Guest blog by Graham Perner, TTF Volunteer
TTF has planted hundreds of native trees alongside our creeks. These buffers along the stream filter and slow polluted runoff from adjacent fields and parking lots. The plants create a shady, cool creek (the kind fish enjoy) and wildlife habitat for birds and other wildlife. Here’s an update from Graham Perner who’s conducting a wildlife survey along one of our buffers:
Hi! I’m Graham Perner and I’m a new volunteer with TTF. I grew up and live in Cheltenham and am a graduate of the University of Wisconsin where I got my degree in Wildlife Ecology.
I’m excited to share an update with you about the mammal and reptile surveys I’m conducting at the TTF creekside planting along the Jenkintown Creek at Ethel Jordan Park in Elkins Park. Every few days, I go out to the park, and check all my tools to see if there are any signs of animals.

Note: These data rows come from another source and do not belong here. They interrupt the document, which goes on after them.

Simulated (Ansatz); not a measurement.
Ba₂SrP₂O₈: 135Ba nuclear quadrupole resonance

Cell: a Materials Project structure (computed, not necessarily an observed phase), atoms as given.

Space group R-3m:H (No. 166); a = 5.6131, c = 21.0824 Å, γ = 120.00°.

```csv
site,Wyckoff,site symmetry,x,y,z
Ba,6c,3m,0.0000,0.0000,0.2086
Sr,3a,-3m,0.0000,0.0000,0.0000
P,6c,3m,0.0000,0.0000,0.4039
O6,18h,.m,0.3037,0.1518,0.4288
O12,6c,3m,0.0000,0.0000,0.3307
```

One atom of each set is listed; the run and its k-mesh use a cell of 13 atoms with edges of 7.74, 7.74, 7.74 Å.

I have three sets of tools that I’ll be using throughout the study. The first, which hasn’t been set up due to the recent rainy weather, are the track plates. These are metal plates that are covered in black carbon powder. When an animal steps on the plate, it will leave a footprint which I can use to identify the type of animal. The second tool is called a cover board. These are wooded boards that I put down as shelter for animals, mostly reptiles. Every couple of days, I come out, lift up the boards and see what’s underneath. It’s a lot like going by the creek to lift up a log or rock to see what’s under it!
Our last tool is a set of trail cameras. These are motion sensor cameras that takes two pictures when something sets them off. We have already captured some pretty cool stuff from these cameras — take a look through the slideshow above! I hope to record even more animals on these cameras and hope to be surprised by what’s out there in our suburban neighborhoods.
I will continue to provide regular updates throughout this project, but here’s my wildlife tally so far: Red Fox, Canada Goose, Grey Squirrel, White-tailed Deer, American Robin, White-breasted Nuthatch, Mourning Dove, American Goldfinch, Red-headed Woodpecker, and Common Grackle.
Any questions? Contact me at firstname.lastname@example.org.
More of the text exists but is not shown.